Majority: Bank of Ghana’s GH¢19bn Loss Reflects Cost of Economic Stabilisation Efforts
Credit: citinewsroom

The majority in parliament has said that the much-publicised GH¢19 billion loss recorded in the Bank of Ghana’s 2025 financials must be understood within the context of deliberate policy actions that have stabilised the economy.
According to them, the figure does not represent waste or mismanagement, but rather the cost of interventions that have produced tangible economic gains.
Speaking in defence of the central bank’s performance in 2025, the majority argued that the Bank of Ghana had to absorb high financial costs to achieve lower inflation, a stronger currency, and improved macroeconomic stability.

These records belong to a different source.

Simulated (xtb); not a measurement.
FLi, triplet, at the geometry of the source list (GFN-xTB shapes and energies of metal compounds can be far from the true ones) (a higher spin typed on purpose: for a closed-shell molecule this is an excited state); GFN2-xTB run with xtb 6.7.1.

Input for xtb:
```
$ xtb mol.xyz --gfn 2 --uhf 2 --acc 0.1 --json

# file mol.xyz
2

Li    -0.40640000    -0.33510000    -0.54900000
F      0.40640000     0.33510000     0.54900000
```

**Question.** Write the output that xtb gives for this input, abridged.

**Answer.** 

Speaking on behalf of the majority on Thursday, April 30, 2026, the Member of Parliament for Sagnarigu, Atta Issah, said the outcomes being experienced by Ghanaians today are directly linked to those policy decisions.
“The costs you see in the financial statements are the costs of producing the outcomes that you are living through currently. The institution carried them on its books; the country received the benefits.”
He explained that one of the major cost drivers was the aggressive effort to tame inflation, which required the central bank to absorb excess liquidity from the financial system.
“To bring inflation down, the bank had to absorb excess money from the banking industry by issuing short-term bills and paying interest on them. The cost rose from about GH¢8.6 billion in 2024 to GH¢16.7 billion in 2025.”
Mr Issah noted that the increased spending yielded significant results, with inflation dropping sharply.
“The bigger you spend, the bigger your results. In 2025, with a larger spend, inflation fell by eighteen percentage points. The cost was real, and the result was real as well.”
He further pointed to the Bank’s gold purchase programme as another key factor behind the headline cost, explaining that the initiative was instrumental in building Ghana’s reserves.
“The accounting cost of the gold purchase programme stood at GH¢9 billion in 2025. The programme accumulated approximately 111 tons of gold. The gold itself has not been lost. The reserves are real.”
Addressing concerns about the reported GH¢19 billion loss, the majority cautioned against misinterpretation, insisting that part of the figure reflects accounting adjustments rather than actual financial losses.
“What we suffered because of our strong management of the currency resulted in a loss. This is a mirror image of the gain the bank recorded when the Cedi was weakening.”
He argued that a weaker currency would have produced the opposite effect in the books, but at the expense of ordinary citizens.
“A weaker Cedi would have produced an accounting gain and a higher inflation for the ordinary Ghanaian. The right thing happened.”
The majority maintained that the Bank of Ghana’s actions, though costly, have created a buffer for the economy to withstand global shocks, insisting that the benefits outweigh the financial implications recorded in its accounts.